I heard tell from a coworker of mine that someone on a local radio show was talking about how he saw firsthand how rude the legendary Philly phanbase is, but honestly, I didn't see it. I did see a couple Eagles fans being escorted out by the police (which evoked, I'll admit, cheers of E-A-G-L-E-S EAGLES! from the Eagles fans in the surrounding area) but I saw the same with some Panthers fans. I think there was plenty loud, boisterous support, and maybe we didn't cower as much as we should have in an opposing team's stadium, but at least from where I was sitting--and our area was pretty evenly mixed, so there was plenty of opportunity for interaction between Eagles and Panthers fans--I didn't witness any assholian behavior.

I will say however, that got DAMN we can be annoying. Yes, we pretty much outnumbered the Panthers fans by the time the game was over, but there only so many E-A-G-L-E-S EAGLES!! chants that are necessary.

All in all, though, helluva day. If only I could make it happen more often...

Saturday, September 12, 2009

A word to the wise:

If you're filming what's probably the most well-known marching maneuver in all of college sports, do your homework so you don't get whacked with a sousaphone.

Start watching at 2:40 and see the the "i" isn't the only thing that gets dotted.

Friday, September 11, 2009

In Remembrance of 9/11

As the country reflects on the events of September 11, 2001, I think it's appropriate in this blog to acknowledge one way in which the day was commemorated back in 2001.

On November 17, 2001, Auburn University and the University of Alabama would meet in the Iron Bowl, their annual rivalry game. What happened at halftime made history. For the first time, the University of Alabama Million Dollar Marching Band and the Auburn University Marching Band took the field together in a showing of the unity of the American people.
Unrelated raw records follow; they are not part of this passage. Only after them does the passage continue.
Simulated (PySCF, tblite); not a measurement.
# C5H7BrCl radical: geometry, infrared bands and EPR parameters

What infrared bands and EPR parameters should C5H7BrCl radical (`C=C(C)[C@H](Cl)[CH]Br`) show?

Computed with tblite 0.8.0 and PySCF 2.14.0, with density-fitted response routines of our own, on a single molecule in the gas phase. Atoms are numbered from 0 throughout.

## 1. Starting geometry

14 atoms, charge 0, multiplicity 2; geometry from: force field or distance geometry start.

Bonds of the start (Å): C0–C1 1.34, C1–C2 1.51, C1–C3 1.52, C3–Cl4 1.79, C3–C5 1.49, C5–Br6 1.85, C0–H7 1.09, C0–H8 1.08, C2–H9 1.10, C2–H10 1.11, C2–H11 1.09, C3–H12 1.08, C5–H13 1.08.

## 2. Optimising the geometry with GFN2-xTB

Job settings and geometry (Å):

I've expressed before my view on mass bands: In most cases, I don't like them. Regardless of how buddy-buddy two programs may be, the fact remains that on game day, you are supporting teams that are lining up on opposite ends of the field, and, at least in game sense, you are enemies. But that was one of the things that made this performance that much more meaningful. These weren't just two teams that happened to be matched up with one another for one night of football. These are schools that hate each other 400 days out of every 365 day year. And yet, their two bands came together for something larger than themselves in a showing of unity.

I wish it was possible to find on Youtube or somewhere, but I do have it on mp3, and I'll leave you with the words that introduced the two programs:

"Ladies and Gentlemen, today is a special day in Iron Bowl history and the great state of Alabama. For the first time, our two great universities share the field at halftime in an unprecedented event and come together as one as we pay tribute to the greatest country on Earth in a salute to America. Under the joint direction of Kathryn Scott and Dr. Rick Good, the University of Alabama Million Dollar Band and the Auburn University Marching Band open with the Theme from 2001, a year in our nation's history when we put aside our differences to stand together in support of our great country, the United States of America."

Monday, September 7, 2009

And we're back!

Welcome to those who made their way over from the link The Bull Gator! If you're not already reading his blog, definitely check it out. If you're a Bull or a Gator, the connection is obvious, but even if you're not, there's still quality sports coverage and enjoyable reading to be had.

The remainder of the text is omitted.